16 Dec

tutorial: binding off when yarn has run out

Binding off when yarn has run out - a tutorial by La Visch Designs

Of course you always make sure that you have enough yarn left to bind off your project. I myself like to weigh the amount of yarn each row or round uses when I’m nearing the end of the project (or yarn!) to make sure enough enough left to bind off. Depending on the type of bind off I plan on using, I know I have to reserve about twice or three times the amount of the last row.

However, it won’t hurt to know more about binding off when yarn has run out, in case of emergency. You know, in that very rare situation that you have lost that game of yarn chicken… Mind you, this is really only an option in special cases, because this bind off tends to be quite tight. This lack of elasticity makes it not really suitable for things like neck openings of sweaters or projects to be blocked out significantly for best results, like lace.

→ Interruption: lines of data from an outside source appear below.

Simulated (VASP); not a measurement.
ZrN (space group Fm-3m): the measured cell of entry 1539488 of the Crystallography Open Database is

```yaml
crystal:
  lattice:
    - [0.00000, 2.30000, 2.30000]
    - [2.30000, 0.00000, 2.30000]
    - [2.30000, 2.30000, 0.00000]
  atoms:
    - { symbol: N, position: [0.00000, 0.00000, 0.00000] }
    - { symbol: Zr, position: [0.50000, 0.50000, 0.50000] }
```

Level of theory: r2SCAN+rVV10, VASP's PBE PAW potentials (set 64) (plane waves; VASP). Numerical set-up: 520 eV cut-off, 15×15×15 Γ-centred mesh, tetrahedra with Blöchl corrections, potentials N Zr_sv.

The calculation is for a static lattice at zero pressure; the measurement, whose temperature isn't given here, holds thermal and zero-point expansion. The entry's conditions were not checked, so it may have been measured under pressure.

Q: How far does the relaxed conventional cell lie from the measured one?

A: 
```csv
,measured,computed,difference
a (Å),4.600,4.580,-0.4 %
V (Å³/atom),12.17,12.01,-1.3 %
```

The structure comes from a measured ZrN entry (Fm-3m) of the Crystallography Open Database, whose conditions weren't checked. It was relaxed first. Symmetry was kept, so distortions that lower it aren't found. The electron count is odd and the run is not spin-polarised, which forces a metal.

Binding off when yarn has run out – step by step

1. In the picture below you can see that there is very little yarn left: Too little to bind off the normal way.

Binding off when yarn has run out - a tutorial by La Visch Designs

2. Slip the first stitch knit-wise from the left to the right needle.

Binding off when yarn has run out - a tutorial by La Visch Designs

3. Slip the next stitch from your left needle knit-wise to the right needle.

Binding off when yarn has run out - a tutorial by La Visch Designs

4. Pass the first slipped stitch on the right needle over the second stitch.

Binding off when yarn has run out - a tutorial by La Visch Designs

5. Repeat steps 2 to 4 until all stitches have been bound off.

Binding off when yarn has run out - a tutorial by La Visch Designs

6. As you can see in the picture above, there will be leftover yarn on the right while you have one last loop remaining on the left side. If the work must be joined in the round, you can connect it by pulling the remaining yarn through the last live stitch, securing the end by weaving it in. If the work will remain flat, you need about 10 cm of yarn from the yarn end to secure this last live stitch. Cut this length, pull it through the stitch and weave all the loose ends in.

Not ideal, but a good technique to know in case it is ever needed!